Monday, 15 April 2024 13:25

Data of Terroir: Understanding regional variation in Marlborough

Written by  Nadine Worley

Collective data from more than 1,000 Marlborough Sauvignon Blanc vineyards is helping grow understanding of the region's terroir.

A recent paper in the Australian Journal of Grape and Wine Research – Underpinning Terroir with Data: Integrating Vineyard Performance Metrics with Soil and Climate Data to Better Understand Within-Region Variation in Marlborough, New Zealand – uses yield and harvest dates supplied by local wine companies. Lead researcher Dr Rob Bramley, Senior Principal Research Scientist at CSIRO in Adelaide, has done similar studies in the Barossa Valley and Margaret River with publicly available soil and climate data, but says the Marlborough study was able to take that a step further. “Wine companies already collect a huge amount of data for their own purposes, and it is a great credit to the growers and wine companies in Marlborough that they were willing to share their data. The overwhelming majority of people who we asked for data were willing to contribute it and I think the study shows the power of doing that”.

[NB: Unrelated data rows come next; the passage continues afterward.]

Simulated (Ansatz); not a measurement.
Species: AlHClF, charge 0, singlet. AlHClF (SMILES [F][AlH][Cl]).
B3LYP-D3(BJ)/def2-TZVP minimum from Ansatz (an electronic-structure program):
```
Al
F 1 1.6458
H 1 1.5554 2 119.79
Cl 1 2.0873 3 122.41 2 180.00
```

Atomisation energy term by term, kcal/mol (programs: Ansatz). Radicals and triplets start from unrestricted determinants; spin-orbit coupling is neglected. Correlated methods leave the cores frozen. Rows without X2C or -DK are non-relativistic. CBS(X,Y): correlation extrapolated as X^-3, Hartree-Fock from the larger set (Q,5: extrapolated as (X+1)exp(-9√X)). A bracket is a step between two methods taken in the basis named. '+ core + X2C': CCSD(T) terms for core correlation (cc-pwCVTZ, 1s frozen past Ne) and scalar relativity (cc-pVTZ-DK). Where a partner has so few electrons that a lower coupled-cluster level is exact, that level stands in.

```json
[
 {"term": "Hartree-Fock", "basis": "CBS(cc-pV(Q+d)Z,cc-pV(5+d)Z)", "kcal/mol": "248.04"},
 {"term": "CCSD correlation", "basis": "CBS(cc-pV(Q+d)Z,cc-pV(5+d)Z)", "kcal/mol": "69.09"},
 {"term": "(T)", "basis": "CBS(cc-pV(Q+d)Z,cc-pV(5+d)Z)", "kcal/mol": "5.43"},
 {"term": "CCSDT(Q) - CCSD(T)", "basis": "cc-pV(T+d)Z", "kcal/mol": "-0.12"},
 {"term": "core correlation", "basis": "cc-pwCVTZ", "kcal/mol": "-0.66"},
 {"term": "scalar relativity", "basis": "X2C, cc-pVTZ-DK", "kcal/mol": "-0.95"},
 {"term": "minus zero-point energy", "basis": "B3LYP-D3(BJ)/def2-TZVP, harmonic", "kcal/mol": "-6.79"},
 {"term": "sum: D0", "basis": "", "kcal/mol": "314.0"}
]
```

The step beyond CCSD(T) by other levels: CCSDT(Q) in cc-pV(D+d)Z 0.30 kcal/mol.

The project’s initial purpose was to address the question of whether there are areas in Marlborough that are sufficiently similar “that under the same kind of management, you can make measurements in one place to help you make a decision in another”, he says. But that quickly became much more of a “terroir question”. The research team was able to overlay data on vineyard performance (yield and harvest date) with biophysical data (soils and climate) to give a holistic view of regional-scale variation in the terroir of Marlborough. The study concluded that the Marlborough region has characteristically variable Sauvignon Blanc production, with a key finding being the apparent distinction between the Wairau and Awatere valleys. “Interestingly, the delineations that we’ve identified are a little bit different to those which have been identified previously. The Wairau and Awatere Valleys are very clearly quite different and then there is an area in the lower Wairau which is inherently higher yielding than anywhere else and that’s quite clearly associated with its much siltier soils.”

Co-author Dr Mike Trought has had a long interest in Marlborough terroir and says the study also highlighted pockets of the Wairau plains that consistently appear to be lower yielding. The study is a first step, highlighting research opportunities to “further understand the ’why?’ behind regional variability”, Mike says. “There are a lot of hypotheses as to why we see these variations... If you look at the soil types, one area is distinctly different to other areas on the Wairau Plain. If it is simply high water holding capacity, then why doesn’t irrigation have the same effect? If it is a nutritional effect, how will fertiliser alter that?”

The study points to future implications for many aspects of the Marlborough industry, from vineyard management and winery logistics to future planning around regional expansion and contraction. The study can start conversations about subregionality in Marlborough and “to what extent our knowledge of subregional differences can be used in the marketing perspective”, Mike says. “While some wines comparing various vineyards at the same harvest soluble solids were made during the Sauvignon Blanc research programme, the number of sites were limited,” he adds.
Rob would like the research to delve into the resulting wines. “If we could analyse some fruit chemistry or get some sensory analysis done based on the clustering that we’ve identified, it would be very interesting to see to what extent those differences are expressed in the wines.”